The question has even arisen as to whether the WTO will challenge any of these EU measures either through the Dispute Settlement provisions of the TCA or in the WTO? The UK, presumably at the USA’s behest, has not joined the MultiParty Interim Arrangement – a voluntary system of dispute settlement and arbitration intended to substitute for the currently inoperative Dispute Settlement System of the WTO, which is currently inoperative because the US has blocked the appointment of its appeal body judges resulting in the system ceasing to function.

This author doubts that the UK will go down this road, for several reasons. First, he who casts the first stone – the UK may not be blameless itself when it comes to respecting the sustainability commitments of the TCA. The Rwanda scheme (although this has been dropped by Labour), its own CBAM, the rolling out of Freeports (explicitly geared to giving a competitive advantage via relaxed labour or environmental laws or tax breaks that would amount to a challengeable subsidy) – any of these could fall foul of the TCA. Even water pollution if the policy choices leading to this were to be regarded as a breach of the human right to safe water access.

Secondly, the first signs are that the newly elected Labour government is keen to pursue the route of cooperation with the EU and not confrontation and litigation. It will wish to build bridges and not burn them. That was clear from the UK-hosted European Political Community meeting held at Blenheim in July.

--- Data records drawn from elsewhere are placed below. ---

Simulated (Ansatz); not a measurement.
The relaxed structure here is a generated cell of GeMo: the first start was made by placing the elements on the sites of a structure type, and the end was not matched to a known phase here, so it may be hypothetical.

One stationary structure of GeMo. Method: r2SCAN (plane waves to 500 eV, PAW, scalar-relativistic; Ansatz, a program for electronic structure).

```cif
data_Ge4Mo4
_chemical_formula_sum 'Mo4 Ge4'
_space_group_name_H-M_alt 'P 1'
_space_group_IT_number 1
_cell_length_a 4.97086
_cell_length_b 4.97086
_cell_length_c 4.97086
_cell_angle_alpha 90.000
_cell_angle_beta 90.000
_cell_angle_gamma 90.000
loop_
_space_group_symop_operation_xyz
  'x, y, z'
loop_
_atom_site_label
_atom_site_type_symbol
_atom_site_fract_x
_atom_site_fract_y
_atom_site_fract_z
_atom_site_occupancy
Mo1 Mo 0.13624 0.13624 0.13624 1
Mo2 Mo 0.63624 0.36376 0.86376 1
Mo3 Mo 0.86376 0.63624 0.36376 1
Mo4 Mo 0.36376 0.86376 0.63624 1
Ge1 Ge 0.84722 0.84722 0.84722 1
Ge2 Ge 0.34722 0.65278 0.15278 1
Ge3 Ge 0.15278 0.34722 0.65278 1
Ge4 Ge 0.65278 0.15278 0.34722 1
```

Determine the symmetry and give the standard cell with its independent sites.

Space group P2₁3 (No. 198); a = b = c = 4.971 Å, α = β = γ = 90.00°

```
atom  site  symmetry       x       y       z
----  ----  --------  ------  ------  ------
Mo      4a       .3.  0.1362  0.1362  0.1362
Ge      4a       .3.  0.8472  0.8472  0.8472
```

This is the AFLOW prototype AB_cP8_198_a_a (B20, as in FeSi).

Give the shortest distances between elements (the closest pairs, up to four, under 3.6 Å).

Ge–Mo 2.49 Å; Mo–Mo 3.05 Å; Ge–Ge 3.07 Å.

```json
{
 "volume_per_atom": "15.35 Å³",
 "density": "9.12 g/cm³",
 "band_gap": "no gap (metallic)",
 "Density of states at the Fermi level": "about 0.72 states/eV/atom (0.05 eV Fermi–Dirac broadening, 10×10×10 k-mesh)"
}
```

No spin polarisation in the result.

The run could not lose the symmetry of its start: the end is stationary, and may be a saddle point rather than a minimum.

In an ideal world the 2025 review of TCA implementation could be the occasion to address several key issues on which the UK and EU would be well advised to develop their relations, including mutual recognition of professional qualifications, mobility arrangements especially for youth, financial services regulatory rapprochement, UK access to Erasmus and Copernicus, reciprocal granting of cabotage for road and air transport, mutual recognition of conformity assessment, Sanitary and phytosanitary measures (SPS), veterinary equivalence, or the launch of a digital and AI Strategic Dialogue, among other important policy areas.

But only relatively few of these issues are likely to be pursued in 2025, for a range of reasons. One must first of all bear in mind that the review of the TCA scheduled for next year is explicitly a review of its implementation, and not its renegotiation, so there are limits to the extent to which it can be used to fix differences in substance on sustainable development or address the other areas noted above. In addition, the UK may not at first be able to identify or put on the table issues of interest to the EU – be it defence and security cooperation, mobility, or EU citizens’ rights – in order to create incentives and trade-offs for the EU to negotiate or expand the narrow focus of the TCA review agenda. All negotiations need issues of interest to both sides.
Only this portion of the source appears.